Bronze Star with First Oak Leaf Cluster (for second Bronze Star with "V")
earned
3.3.03-5.19.03
while serving with
8th Air Support Operations Flight, in support of special-operations forces
When then-Air Force Staff Sgt. Robert L. Zackery III and the rest of a special-operations task force neared one of Saddam Hussein’s palaces, Iraqi anti-aircraft guns filled the night sky with lethal streaks of light.
“Like an old World War II video,” Zackery, now 29 and a technical sergeant, recalled of the 2003 raid on the Tharthar palace complex northwest of Baghdad.
“Pitch black, dark sky, would light up every two seconds: boom, boom, boom,” said Zackery. “Explosions both ways. It was something out of a movie, honestly. I never experienced anything like that before.”
Within minutes it would be Zackery’s job to start directing airstrikes onto those anti-aircraft sites and other enemy positions, including a unit of Saddam’s Republican Guard nearby.
About 40 special-operations troops flew in aboard special ops-modified HH-60 Black Hawk and MH-47 Chinook helicopters, supported by various combat aircraft including A-10 Thunderbolts.
As part of an Air Force terminal attack control party, or TAC-P, Zackery’s job was to go in with ground troops and relay to pilots the information they needed to attack ground targets.
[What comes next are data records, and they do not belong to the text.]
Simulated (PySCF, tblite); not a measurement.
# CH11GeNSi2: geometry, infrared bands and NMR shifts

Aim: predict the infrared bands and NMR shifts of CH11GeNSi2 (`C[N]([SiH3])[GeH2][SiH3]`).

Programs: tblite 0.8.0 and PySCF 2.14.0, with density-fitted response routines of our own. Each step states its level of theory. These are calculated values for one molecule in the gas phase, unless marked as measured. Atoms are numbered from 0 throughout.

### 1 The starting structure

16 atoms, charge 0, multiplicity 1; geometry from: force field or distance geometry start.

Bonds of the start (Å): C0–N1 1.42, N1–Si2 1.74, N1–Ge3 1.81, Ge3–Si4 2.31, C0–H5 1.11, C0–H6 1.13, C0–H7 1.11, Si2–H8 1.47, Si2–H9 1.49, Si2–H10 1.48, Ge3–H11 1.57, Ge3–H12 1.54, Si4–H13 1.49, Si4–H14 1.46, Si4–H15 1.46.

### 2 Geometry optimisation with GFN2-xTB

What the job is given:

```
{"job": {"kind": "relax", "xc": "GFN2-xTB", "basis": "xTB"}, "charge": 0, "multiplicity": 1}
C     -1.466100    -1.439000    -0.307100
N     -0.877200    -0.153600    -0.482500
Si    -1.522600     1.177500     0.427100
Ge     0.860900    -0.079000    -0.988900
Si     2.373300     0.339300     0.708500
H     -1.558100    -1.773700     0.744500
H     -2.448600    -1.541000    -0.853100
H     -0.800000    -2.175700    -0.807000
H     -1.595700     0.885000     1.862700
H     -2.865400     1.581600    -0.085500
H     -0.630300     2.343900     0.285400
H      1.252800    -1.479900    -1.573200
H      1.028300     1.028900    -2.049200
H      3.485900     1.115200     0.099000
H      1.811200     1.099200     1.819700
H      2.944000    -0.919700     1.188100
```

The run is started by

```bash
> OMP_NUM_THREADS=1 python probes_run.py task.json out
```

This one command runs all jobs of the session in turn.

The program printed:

Zackery was a veteran of the 2001 invasion of Afghanistan and had been awarded the Bronze Star with “V” device for his actions there. But this was his first mission in Iraq, and it led in part to his second Bronze Star with “V.”
The raiding party touched down around 3 a.m. Some troops dashed toward several four-story palace buildings and started clearing them floor by floor, while others concentrated on assaulting other parts of the complex.
Zackery, as planned, set himself up on the fourth story of one of the guest towers for the duration of the mission.
As he looked out across a road through night-vision goggles, he spotted an Iraqi pickup truck with armed men in the back, speeding toward the palace grounds.
He radioed two of the A-10s.
One swept to the attack, the pilot firing his 30 mm Gatling gun. Zackery saw sparks fly off the pavement around the truck, but nothing more, and thought the pilot had missed. In the next instant, the truck exploded in flames.
Moments later, Zackery saw two more pickups heading in and again called them in to the A-10s. Both trucks were destroyed.
By now, aircraft were drawing Iraqi ground fire, and Zackery pinpointed the gun positions for the pilots. The A-10s destroyed four positions.
About 45 minutes after they’d touched down, the raiding party reboarded helicopters and departed.
Later, while at Fort Lewis, Wash., Zackery received his second Bronze Star. Among the actions specified in the accompanying citation was his role in the palace raid.
“His calm professionalism under fire resulted in the destruction of enemy reinforcement vehicles approaching the palace perimeter …” it stated.
And how did he come by that calm professionalism under fire?
Consider his response to what he’d tell others asking him for advice about combat service:
“First of all, I’d start with the cliche, ‘The more you sweat in peace, the less you bleed in war,’ ” he said. “The more you know your job, the more you train, whatever you do, when you have that combat stress placed on you, you’re not worried because you know you’re prepared.”